Consider the string aba.
All of its substrings are: [a,b,a,ab,ba,aba].
In the above list, character 'a' appears 6 times and b appears 4 times.
Is there any formula for calculating this? that is the number of occurrences of a character 'c' of s in all substrings of s.
In a string of length n, there are n(n+1)/2 substrings.
The character at index i appears once in every substring, except for the substrings that end at character i-1 or before, and except for the substrings that start at character i+1 or after. Note that here I'm only counting this specific occurrence of the character at index i.

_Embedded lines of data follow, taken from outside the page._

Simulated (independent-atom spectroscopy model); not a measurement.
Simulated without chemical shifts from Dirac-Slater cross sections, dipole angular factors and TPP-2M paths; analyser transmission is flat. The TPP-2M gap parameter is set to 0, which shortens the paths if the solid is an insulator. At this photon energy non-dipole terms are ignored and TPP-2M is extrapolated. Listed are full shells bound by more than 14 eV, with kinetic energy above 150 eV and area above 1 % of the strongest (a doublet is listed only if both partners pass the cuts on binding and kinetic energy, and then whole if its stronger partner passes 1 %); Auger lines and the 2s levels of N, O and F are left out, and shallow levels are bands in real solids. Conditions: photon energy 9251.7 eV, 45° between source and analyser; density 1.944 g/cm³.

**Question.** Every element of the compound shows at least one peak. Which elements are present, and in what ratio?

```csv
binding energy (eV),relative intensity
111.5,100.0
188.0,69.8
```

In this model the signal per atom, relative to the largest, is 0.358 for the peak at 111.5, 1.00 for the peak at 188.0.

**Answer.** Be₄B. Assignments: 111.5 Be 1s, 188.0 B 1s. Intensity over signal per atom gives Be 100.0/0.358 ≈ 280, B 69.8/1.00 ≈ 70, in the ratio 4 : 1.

Let me rephrase that: in a string S c T
, where S
and T
are two substrings and c
is a character, this occurrence of character c
appears once in every substring of S c T
, except in substrings of S
and in substrings of T
.
Thus the number of substrings in which appears the character at index i
in a string of length n
is:
k_i = n(n+1)/2 - i(i+1)/2 - (n-i-1)(n-i)/2
If we expand, cancel out terms, and refactor:
k_i = n(n+1)/2 - i(i+1)/2 - (n-i-1)(n-i)/2
k_i = (n(n+1) - i(i+1) - (n-i-1)(n-i)) / 2
k_i = (n²+n -i²-i -n²+ni+in-i²+n-i) / 2
k_i = (2n + 2ni -2i - 2i²) / 2
k_i = n + ni - i - i²
k_i = n(i+1) - i(i+1)
k_i = (i+1) (n-i)
We can sum on all occurrences of this character. In python, this gives the following function:
def count_occurences_in_substrings(s, c):
n = len(s)
return sum(
(i + 1) * (n - i)
for i, a in enumerate(s) if a == c
)
Testing by comparing against a bruteforce function that actually generates the substrings:
from itertools import combinations
def bruteforce(s, c):
return ''.join(s[i:j] for i,j in combinations(range(len(s)+1), 2)).count(c)
for s in ['aba', 'abcdefg', 'bcdaefg']:
k1 = count_occurences_in_substrings(s, 'a')
k2 = bruteforce(s, 'a')
print('{:8s}: {:2d},{:2d}'.format(s, k1, k2))
# aba : 6, 6
# abcdefg : 7, 7
# bcdaefg : 16,16